Tenant Fees Bill – what you need to know about the Government amendments
The Government has proposed amendments to the Tenant Fees Bill, which is currently being debated in the House of Lords. The amendments are due to be debated in the Lords on Tuesday 11 December.
The main amendments which affect landlords are:
The maximum security deposit being limited to five weeks’ – rather than six weeks’ – rent, for tenancies less than £50,000 per year (and remain six weeks for tenancies above this threshold).
The Government’s original proposal was for the security deposit to be capped at four weeks’ rent; we campaigned for this to be increased to six weeks to allow flexibility. Our research shows that landlords who hold a deposit currently ask for an average of 4.8 weeks’ rent, and so many will be unaffected by the change. However, we remain concerned that the lower limit will affect the ability of tenants who have a higher risk profile, for example if they own pets or have a poor credit rating, to agree a tenancy. We have expressed our concerns to the Government and will continue to push for changes to enable landlords to manage risks effectively.
The ‘default fees’ or permitted payments where costs arise from a fault of a tenant have been limited to instances where tenants have lost a key or other security device, or where a tenant is at least two weeks late in paying their rent.
Where there are further contractual breaches, landlords will be able to charge for damages, however if a tenant fails to pay, the landlord will either need to pursue this claim in court or make a claim against the security deposit via their deposit protection scheme. There remains a clause in the Bill for the Government to amend the list of permitted payments in the future, without needing to go back to Parliament.
A number of amendments related to holding deposits, taken before a tenancy begins.
- Landlords and agents are only allowed to take one holding deposit for a property at any one time. They must pay the first prospective tenant’s deposit back in full before taking a second holding deposit (unless allowed to retain the deposit e.g. because the tenant chooses not to enter into the tenancy, or provides false information).
- Where landlords and agents do retain a deposit, they must explain to the tenant in writing why they are doing so.
- If there is the right to retain the deposit, but the tenancy is still entered into, it must be returned to the tenant.
- The holding deposit must also be refunded if a requirement is imposed which breaches the ban or if the landlord or tenant behaves in an unreasonable manner, so that the tenant cannot be reasonably expected to enter into the tenancy.
Other amendments proposed
The Government has proposed amendments in relation to client money protection (CMP), including ensuring that deposits protected in an approved tenancy deposit scheme are not required to also be protected under CMP.

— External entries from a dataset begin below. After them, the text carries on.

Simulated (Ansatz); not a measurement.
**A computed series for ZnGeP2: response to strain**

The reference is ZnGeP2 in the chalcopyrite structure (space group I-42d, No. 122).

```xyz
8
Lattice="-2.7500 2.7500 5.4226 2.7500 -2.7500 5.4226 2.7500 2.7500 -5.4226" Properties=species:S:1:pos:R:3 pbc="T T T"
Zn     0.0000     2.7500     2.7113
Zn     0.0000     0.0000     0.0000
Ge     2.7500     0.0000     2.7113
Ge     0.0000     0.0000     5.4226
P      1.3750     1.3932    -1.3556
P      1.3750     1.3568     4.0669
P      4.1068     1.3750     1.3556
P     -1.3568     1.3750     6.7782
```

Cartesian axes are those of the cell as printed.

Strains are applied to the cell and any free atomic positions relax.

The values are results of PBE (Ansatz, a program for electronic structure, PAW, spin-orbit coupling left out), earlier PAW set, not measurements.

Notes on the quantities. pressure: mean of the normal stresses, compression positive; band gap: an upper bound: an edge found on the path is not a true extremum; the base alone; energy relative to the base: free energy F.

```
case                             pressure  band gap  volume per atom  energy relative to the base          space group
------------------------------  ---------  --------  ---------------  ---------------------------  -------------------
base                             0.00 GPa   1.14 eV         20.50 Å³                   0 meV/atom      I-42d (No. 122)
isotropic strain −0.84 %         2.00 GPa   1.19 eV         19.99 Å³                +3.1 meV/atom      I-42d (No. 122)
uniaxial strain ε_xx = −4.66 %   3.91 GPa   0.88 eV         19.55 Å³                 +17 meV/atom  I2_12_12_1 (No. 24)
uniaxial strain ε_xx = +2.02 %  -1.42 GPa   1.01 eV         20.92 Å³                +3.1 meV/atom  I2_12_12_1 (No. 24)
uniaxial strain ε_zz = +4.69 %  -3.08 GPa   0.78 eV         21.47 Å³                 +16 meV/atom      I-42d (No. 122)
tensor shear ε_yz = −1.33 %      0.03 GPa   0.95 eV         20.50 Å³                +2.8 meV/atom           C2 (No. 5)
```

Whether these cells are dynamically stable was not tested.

They have also proposed excluding Homeshare schemes and local authorities and the Greater London Authority where they are acting on behalf of a tenant from the scope of the Bill. The latter is to allow local authorities to continue to make payments in connection with a tenancy where they are acting on behalf of a tenant or guaranteeing their rent – particularly to support local authorities to undertake their duties to prevent homelessness.
The proposed amendments to the Bill will be debated in the House of Lords on Tuesday 11 December. The Bill will need to return to the Lords again before being considered for approval in the Commons at some point in the new year, dependent on Parliamentary time.